The Charlotte Street Foundation and Spencer Museum of Art at KU are delighted to announce the winners of 2016 Rocket Grants Awards: Eleven innovative and public-facing projects were chosen from among a competitive pool – all with a reach towards audiences outside of traditional arts venues and some with a specific focus on stimulating and sustaining the regional arts community.
The selection panel was composed of four jurors – two national and two from the region: Rosten Woo, Los Angeles; Cameron Shaw, New Orleans; Benjamin Rosenthal, Lawrence, KS; and Lisa Cordes, Kansas City.
A total of $60,000 was awarded to the selected artists and artist teams, bringing the program’s total awards to regional artists to date to $332,000. A public Awards Ceremony will be held on June 2, 2016, 5.30-8 PM at the new KCAI Gallery facility (formerly Grand Arts) – at which the new awardees will make 3-minute pecha kucha presentations about their projects.
Rocket Grants are in their seventh round of funding, having just received a recommitment of support from the Andy Warhol Foundation for the Visual Arts through the 2017-2018 cycle.
The eleven recipients funded this year bring the total number of cross-disciplinary projects supported to 71, which together have directly involved at least one hundred and ninety six artists. Hundreds of others have been integrally and peripherally included in the performances, publications, workshops, artist-run spaces, videos, public installations, events and websites that the awards have funded.
In the brief descriptions below the lead artist is identified in bold type. For more information click on the project name.
R& D Awards ($2,000 up front with an option for $4,000 implementation)
Paul Donnelly, Erica Iman, Meredith Host, Alex Watson, Rain Harris, Jana evans, Chandra DeBuse, KC Urban Potters Project Space: A cooperative exhibition space that provides an environment to create, educate, and engage with the local community through exhibition programming including regional and national artists. The artists aim to educate the public by providing the opportunity to discover the creative process – through artist talks, hands-on workshops, and communal food gatherings, and sparking dialogue between makers and non-makers about the importance of handmade pottery in our daily lives.
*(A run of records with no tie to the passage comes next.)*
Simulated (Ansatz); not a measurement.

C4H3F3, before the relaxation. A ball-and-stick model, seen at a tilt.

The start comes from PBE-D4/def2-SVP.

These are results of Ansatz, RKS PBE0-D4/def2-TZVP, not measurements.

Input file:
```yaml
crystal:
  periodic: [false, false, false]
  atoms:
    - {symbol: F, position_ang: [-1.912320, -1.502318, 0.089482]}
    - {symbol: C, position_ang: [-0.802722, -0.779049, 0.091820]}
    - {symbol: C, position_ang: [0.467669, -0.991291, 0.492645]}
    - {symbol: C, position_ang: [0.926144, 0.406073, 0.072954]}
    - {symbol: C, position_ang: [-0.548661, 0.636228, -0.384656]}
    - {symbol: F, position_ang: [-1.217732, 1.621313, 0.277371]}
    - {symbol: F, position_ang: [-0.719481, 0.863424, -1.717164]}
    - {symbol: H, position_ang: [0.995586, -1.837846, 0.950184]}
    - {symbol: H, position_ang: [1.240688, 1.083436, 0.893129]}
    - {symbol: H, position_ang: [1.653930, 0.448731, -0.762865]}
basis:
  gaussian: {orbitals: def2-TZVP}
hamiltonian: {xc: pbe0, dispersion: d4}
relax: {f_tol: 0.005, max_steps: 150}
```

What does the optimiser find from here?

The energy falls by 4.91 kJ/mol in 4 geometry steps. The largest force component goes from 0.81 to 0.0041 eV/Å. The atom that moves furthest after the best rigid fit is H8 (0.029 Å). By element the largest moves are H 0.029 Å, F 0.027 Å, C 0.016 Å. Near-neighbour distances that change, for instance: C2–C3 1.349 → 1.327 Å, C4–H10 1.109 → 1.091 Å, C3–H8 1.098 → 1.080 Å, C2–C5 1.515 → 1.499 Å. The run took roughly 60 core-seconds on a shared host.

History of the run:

Emily Sloan, The ToTLuck: A series of 3 one-night only photographic installations, which will take place around the Kansas City metropolitan area in and on a 1960 Airstream trailer, the Trailer of Truth (ToT). Participants are encouraged to bring snacks to share, “potluck” style. Each gathering/installation will build on the previous one and experimentally push photographic interpretation into performance – including music, dance and spoken word. A cross-pollination of art disciplines and audience will create conversation, push the boundaries of “the photographic image” and present work in accessible public spaces.
Modified R&D Award ($4,000 up front with an option for $2,000 implementation)
Anthony Rea, Where We No Longer Gather: Liberty Memorial, Penn Valley Park and Public Queer Looks: During the 80’s and mid-1990’s Liberty Memorial was a Queer space defined by the movements and looks only a body of Queer people can conjure. This photographic project is a site-specific, public engagement piece attempting to document an unrecorded history of a community who no longer gathers, and ask questions around the issues of community displacement, removal and the lack of a public Queer space
Modified Full Project Award ($2,000)
Melaney Mitchell, Blair Schulman & Patricia Bordallo Dibildox, Informality Radical Public Programming: A year-long series of public interventions designed to grow a more dynamic audience. By staging a series of public programs like Pop Up Guerrilla Docents, Digital/Critical Critique Nights, CRIT 2 CRIT, and Art Writing JAMZ the artists will expand their reach and network, and produce a new video criticism series.
Modified Full Project Award ($4,000)
Father-Daughter Confessional (Don Wilkison & Sarah Wilkison), Cut Your Hair in the Socialist Style: A salon-within-a-salon that takes place in the culminating months of the 2016 US presidential election cycle. Barber shops and hair salons have long been safe zones for public debate; with this project the artists reaffirm that artist salons also act as cultural touchstones and provide venues where potentially contentious issues can be discussed in a sane, measured, and meaningful way – furthering dialogue toward resilient solutions.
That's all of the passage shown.